As tax-cut deals go, the “Tax Relief, Unemployment Insurance Reauthorization and Job Creation Act of 2010” was never a winner.
In fact, it really had only one thing in its favor: extending the 2001 and 2003 tax cuts, which are set to expire at the end of this month. Tax relief, of course, is just what our struggling economy needs -- now. As President Obama said, it would be “a grave injustice” to let taxes to go back up. Such a hike would be “a chilling prospect for the American people.”
Unfortunately, the tax-cut deal has deteriorated since it was first announced, with congressional liberals loading it with special-interest provisions and vowing to still raise taxes on the hated “rich.” It has morphed from an agreement that conservatives could begrudgingly accept to an unholy mess that no one who cares about America’s financial health can support.
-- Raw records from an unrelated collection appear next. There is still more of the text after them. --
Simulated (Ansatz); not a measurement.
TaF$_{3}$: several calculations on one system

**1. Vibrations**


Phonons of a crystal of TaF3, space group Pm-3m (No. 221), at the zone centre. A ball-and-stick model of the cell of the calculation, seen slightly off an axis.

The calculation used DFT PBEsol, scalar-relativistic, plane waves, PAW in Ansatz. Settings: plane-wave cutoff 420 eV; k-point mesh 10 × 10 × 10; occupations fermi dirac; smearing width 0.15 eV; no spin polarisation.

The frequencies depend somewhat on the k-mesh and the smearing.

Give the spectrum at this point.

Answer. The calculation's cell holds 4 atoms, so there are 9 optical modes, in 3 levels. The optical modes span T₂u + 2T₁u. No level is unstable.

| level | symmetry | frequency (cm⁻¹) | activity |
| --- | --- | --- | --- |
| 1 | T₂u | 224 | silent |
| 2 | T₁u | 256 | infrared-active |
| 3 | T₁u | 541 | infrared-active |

Even a clean deal that offered temporary tax relief would be no great shake. Better than nothing? Sure. But extending it for only two years would mean that 1) we’d likely be back here in just 24 months, engaging in the usual political horse-trading, while the productive sector of our economy holds its breath, and 2) the atmosphere of uncertainly would continue to cloud our economy.
Businesses in a free society need one thing above everything else if they’re to thrive: certainty. If they don’t know whether taxes are going up in the near future, they hedge their bets. They delay buying new equipment. They hire fewer people. It’s bad enough when a few businesses do it. But multiplied across the sprawling American economy, this trend drags us down. Unemployment stays high, investment dries up. Recovery remains elusive.
Consider the rest of this deal, however -- and see how the drawbacks pile up.
Lawmakers included a two-year patch of the Alternative Minimum Tax (AMT). They should just repeal it altogether. This is long overdue. The AMT was enacted in 1969 to keep a select group of very wealthy people from paying no tax whatsoever. Yet it was never indexed to inflation. So over the years, its reach has expanded further and further down the income chain. Now we’re reached the point where it’s snagging many individuals who are nowhere near being millionaires, and forcing them to pay a higher rate. We need to fix this for good, not for just a little while.